The ensuing description provides representative embodiment(s) only, and is not intended to limit the scope, applicability, or configuration of the disclosure. Rather, the ensuing description of the embodiment(s) will provide those skilled in the art with an enabling description for implementing an embodiment or embodiments of the invention. It being understood that various changes can be made in the function and arrangement of elements without departing from the spirit and scope as set forth in the appended claims. Accordingly, an embodiment is an example or implementation of the inventions and not the sole implementation. Various appearances of “one embodiment,” “an embodiment” or “some embodiments” do not necessarily all refer to the same embodiments. Although various features of the invention may be described in the context of a single embodiment, the features may also be provided separately or in any suitable combination. Conversely, although the invention may be described herein in the context of separate embodiments for clarity, the invention can also be implemented in a single embodiment or any combination of embodiments.

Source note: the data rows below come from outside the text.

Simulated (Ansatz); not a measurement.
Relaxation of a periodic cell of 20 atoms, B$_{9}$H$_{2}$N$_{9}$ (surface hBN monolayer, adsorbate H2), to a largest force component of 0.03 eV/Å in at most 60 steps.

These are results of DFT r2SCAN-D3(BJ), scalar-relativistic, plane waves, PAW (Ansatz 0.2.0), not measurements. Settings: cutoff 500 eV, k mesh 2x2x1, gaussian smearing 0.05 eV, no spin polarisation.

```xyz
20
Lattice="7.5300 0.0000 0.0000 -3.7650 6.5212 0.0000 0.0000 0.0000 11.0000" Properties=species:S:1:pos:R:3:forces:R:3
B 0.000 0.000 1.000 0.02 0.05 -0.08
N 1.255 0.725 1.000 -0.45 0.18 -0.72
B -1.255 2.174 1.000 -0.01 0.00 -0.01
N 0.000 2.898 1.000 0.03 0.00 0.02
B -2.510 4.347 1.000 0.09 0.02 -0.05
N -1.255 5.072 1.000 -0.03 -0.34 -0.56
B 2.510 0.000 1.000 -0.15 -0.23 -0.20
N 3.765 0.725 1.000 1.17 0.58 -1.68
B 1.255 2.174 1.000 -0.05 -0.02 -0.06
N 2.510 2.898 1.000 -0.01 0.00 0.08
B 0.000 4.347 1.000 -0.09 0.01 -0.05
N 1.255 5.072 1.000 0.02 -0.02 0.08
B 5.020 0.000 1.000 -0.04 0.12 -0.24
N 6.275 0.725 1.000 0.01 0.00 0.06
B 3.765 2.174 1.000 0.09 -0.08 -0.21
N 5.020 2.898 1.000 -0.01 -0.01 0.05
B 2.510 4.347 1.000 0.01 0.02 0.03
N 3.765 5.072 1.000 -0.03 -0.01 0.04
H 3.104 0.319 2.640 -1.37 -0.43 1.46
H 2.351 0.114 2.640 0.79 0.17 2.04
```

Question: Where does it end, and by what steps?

Reference in the specification to “one embodiment”, “an embodiment”, “some embodiments” or “other embodiments” means that a particular feature, structure, or characteristic described in connection with the embodiments is included in at least one embodiment, but not necessarily all embodiments, of the inventions. The phraseology and terminology employed herein is not to be construed as limiting but is for descriptive purpose only. It is to be understood that where the claims or specification refer to “a” or “an” element, such reference is not to be construed as there being only one of that element. It is to be understood that where the specification states that a component feature, structure, or characteristic “may”, “might”, “can” or “could” be included, that particular component, feature, structure, or characteristic is not required to be included.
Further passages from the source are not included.